10 Examples of Culture Shock in pre-Olympic Britain

Rain

I’ve been back in the UK for little more than a week, following a 6 month sabbatical in Australia. It all feels rather different to the place I left last October, so I thought I’d share some reflections, while I still have the perspective of the outsider:

1. What kind of a country is it that can be in drought, and experience flood conditions, at the same time?

2. That nice Mr Gove seems awfully chummy with the Murdochs. I know who to call if I ever fall foul of the Sun King….

3. I go away when the economy seems to be out of recession. I come back and it’s like Groundhog Day. The key to averting economic disaster, in Australia at least seems to lie in Beijing. Isn’t there something we can sell to the Chinese?

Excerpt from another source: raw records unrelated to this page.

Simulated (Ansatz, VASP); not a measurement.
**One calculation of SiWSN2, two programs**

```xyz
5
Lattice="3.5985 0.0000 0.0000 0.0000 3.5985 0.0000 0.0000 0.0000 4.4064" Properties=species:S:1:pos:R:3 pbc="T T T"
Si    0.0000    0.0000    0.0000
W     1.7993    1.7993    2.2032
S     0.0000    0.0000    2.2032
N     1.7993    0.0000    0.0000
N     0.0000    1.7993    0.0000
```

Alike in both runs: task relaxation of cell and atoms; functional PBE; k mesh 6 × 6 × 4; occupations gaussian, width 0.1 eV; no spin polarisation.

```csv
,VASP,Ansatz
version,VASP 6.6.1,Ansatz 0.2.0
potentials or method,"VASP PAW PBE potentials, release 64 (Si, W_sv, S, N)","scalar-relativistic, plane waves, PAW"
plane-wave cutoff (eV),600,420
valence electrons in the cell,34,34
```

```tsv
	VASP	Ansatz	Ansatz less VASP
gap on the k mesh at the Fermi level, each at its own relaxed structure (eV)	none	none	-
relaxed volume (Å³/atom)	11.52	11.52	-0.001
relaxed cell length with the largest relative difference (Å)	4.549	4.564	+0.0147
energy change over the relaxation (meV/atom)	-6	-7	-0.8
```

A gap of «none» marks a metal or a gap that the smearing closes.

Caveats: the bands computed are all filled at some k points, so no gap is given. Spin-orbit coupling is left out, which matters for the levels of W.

4. Whilst Australia boasts some of the finest restaurants in the world, its pies are the finest I’ve tasted. I suspect, though, that this isn’t the reason why everyone in Greggs rolls their eyes whenever a pasty is mentioned? Why has the humble pasty become such a political hot-potato? (Wait, that can’t be right)

5. Don’t we have anything better to talk about than Simon Cowell’s sexual antics?

6. I was severely jet-lagged, but did I see Heathrow staff wearing purple sashes with the word ‘Help’ written on them? And if so, does the world’s least welcoming airport think that’s going to fool anyone?

7. One of the reasons why Aussies and Americans can’t take to football is the  hypocrisy displayed by its proponents. John Terry’s ‘he just backed into my knee, guv’, after the Barcelona game, has preserved the sport’s reputation in the eyes of our colonial cousins.

8. With so many changes being forced upon schools, it seems that the most outspoken critic of current education policy is Jamie Oliver. While Michael Gove seems to be asking people to wait 10 years, before we can judge the success of his policies, where’s the opposition?

9. I know Australia is a very long way away, but why is it never in the news? 

10. Is it just me, or does everybody seem, well, a bit miserable? Event the rich want to get away. Come on, folks, the Olympics are coming!!